Constructed in 1929, Wilson Library is home to the North Carolina Collection, Rare Book Collection, Southern Folklife Collection, University Archives and Records Management Services, and Southern Historical Collection. The library has been expanded several times and its mission has changed over the years from serving as a general academic library to its present use as the home of librarians, archivists, historians, and curators who preserve collections and interpret the history of the university, the state, and the American South. Wilson Library also houses a conservation lab and a sound preservation lab.

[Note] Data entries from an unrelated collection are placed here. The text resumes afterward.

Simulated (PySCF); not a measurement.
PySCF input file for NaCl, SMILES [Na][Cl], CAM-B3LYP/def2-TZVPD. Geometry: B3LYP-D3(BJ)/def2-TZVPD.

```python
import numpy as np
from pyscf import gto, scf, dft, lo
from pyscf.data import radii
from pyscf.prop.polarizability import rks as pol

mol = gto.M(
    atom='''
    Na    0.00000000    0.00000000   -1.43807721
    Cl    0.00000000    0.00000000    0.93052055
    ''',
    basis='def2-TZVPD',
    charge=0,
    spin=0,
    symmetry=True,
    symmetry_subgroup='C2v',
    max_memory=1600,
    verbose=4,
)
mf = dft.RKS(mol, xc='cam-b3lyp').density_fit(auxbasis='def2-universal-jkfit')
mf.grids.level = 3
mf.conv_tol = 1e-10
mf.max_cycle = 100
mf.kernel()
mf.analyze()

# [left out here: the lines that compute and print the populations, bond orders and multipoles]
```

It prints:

University of North Carolina library director Louis Round Wilson advocated for a new library during shortly after accepting his position at UNC in 1901. Wilson believed that a library is the heart of a university and worked to spread awareness of the centrality of the people and programs that might be better served by a new library. University president Harry Woodburn Chase agreed with Wilson and worked to convince the leaders of the school and the state that a new library would serve as a center for the intellectual life of the University of North Carolina.
In 1921, Wilson proposed the construction of this library which was projected to cost $1,000,000, a large sum at the time. Wilson Library was designed and built by architect Arthur Cleveland Nash and named in honor of Louis Round Wilson. In 1932, Wilson left UNC and became the dean of the library school at the University of Chicago.
Wilson Library underwent a renovation in 1952 to add two new wings and a stack expansion. Another stack expansion occurred in 1977. A renovation and restoration project occurred from 1984 to 1987 in order to expand the library for the special collections that are housed there today.